REAL Trending Episode 66: The Trend Towards the Unbundled Brokerage, a Supreme Court’s Decision and it’s Impact on Housing and a Message of Gratitude

REAL Trending Episode 66

The Trend Towards The Unbundled Brokerage, A Supreme Court’s Decision And It’s Impact On Housing And A Message Of Gratitude.

From REAL Trends, the trusted source for real estate industry news, this is REAL Trending, episode 66. We’re breaking down the events of the week, and showing how they impact brokers and agents. I’m Steve Murray, President of REAL Trends. Today, we’re going to discuss the trend towards unbundled brokerage, and what it means for incumbents, an interesting Supreme court case, and its impact on housing, and notes about gratitude for a great 2019, and a hope for a better year for all in 2020. First, a quick message about an upcoming event.

The Unbundled Brokerage

One of the great trends of our time, of course, is the entry of all kinds of new models and the growth of others that have been with us for years, many of which are lower costs, but really what’s happening from our point of view is, we now we’re in an era of the growth and expansion of unbundled brokerage. A little context. Historically, brokerage companies offered office space, management, technology, marketing, education and other support services and in return, agents paid a graduated commission plan, and they paid lesser amounts, the more productive they got. But nonetheless, in return for those commission splits, even some capped plans, the agent received the whole bundle of services.

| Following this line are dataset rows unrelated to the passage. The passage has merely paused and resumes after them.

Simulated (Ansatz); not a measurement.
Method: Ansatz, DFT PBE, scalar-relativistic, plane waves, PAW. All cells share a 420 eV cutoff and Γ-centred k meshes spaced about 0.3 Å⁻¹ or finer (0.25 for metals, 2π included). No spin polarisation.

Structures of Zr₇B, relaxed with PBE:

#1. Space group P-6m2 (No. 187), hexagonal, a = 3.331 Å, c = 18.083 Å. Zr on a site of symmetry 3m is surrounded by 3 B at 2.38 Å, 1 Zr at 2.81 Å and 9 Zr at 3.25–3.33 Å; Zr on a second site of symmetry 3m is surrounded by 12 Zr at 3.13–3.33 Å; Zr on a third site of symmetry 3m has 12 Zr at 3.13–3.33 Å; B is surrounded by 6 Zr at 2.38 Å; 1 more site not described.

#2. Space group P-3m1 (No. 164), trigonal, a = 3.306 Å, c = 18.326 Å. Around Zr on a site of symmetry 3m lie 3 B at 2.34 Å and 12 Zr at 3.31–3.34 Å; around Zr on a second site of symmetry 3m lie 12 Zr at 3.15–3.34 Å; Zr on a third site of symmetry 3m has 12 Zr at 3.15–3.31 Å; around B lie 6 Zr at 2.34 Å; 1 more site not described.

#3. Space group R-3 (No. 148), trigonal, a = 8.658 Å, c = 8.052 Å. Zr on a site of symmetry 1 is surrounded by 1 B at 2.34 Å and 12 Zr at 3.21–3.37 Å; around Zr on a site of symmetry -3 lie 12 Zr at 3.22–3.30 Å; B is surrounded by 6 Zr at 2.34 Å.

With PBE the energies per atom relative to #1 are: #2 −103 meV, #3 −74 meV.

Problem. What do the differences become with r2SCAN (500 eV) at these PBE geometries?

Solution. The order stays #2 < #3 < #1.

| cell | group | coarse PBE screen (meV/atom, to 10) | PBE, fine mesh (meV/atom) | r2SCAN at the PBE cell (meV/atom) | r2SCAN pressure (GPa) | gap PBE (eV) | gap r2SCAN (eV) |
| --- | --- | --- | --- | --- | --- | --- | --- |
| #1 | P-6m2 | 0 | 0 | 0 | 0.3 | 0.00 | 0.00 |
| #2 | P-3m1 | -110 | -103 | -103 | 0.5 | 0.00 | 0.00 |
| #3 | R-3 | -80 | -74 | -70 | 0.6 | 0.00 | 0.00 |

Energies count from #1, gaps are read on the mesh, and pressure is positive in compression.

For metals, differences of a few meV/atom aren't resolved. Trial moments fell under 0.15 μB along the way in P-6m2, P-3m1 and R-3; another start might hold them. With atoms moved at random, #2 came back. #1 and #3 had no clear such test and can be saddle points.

Now we’re seeing the growth, and have seen the growth for years now, of companies charging a very low monthly fee, a very low transaction fee, and almost all the other services are purchased a la carte. Now on the one hand, part of the cause has been the abundance of alternatives to the services offered by brokerage companies in terms of particularly technology marketing and education. There are simply numerous suppliers outside of the brokerage that can supply many of the basic needs that agents may have in those areas and they can be purchased a la carte, or on an as needed basis. We’re seeing the growth in the agent counts across the country in many markets of brokers that are very low cost, very low basic costs and where they do offer some services, particularly technology on occasion, most of the other services agents simply buy on an as needed or a la carte basis.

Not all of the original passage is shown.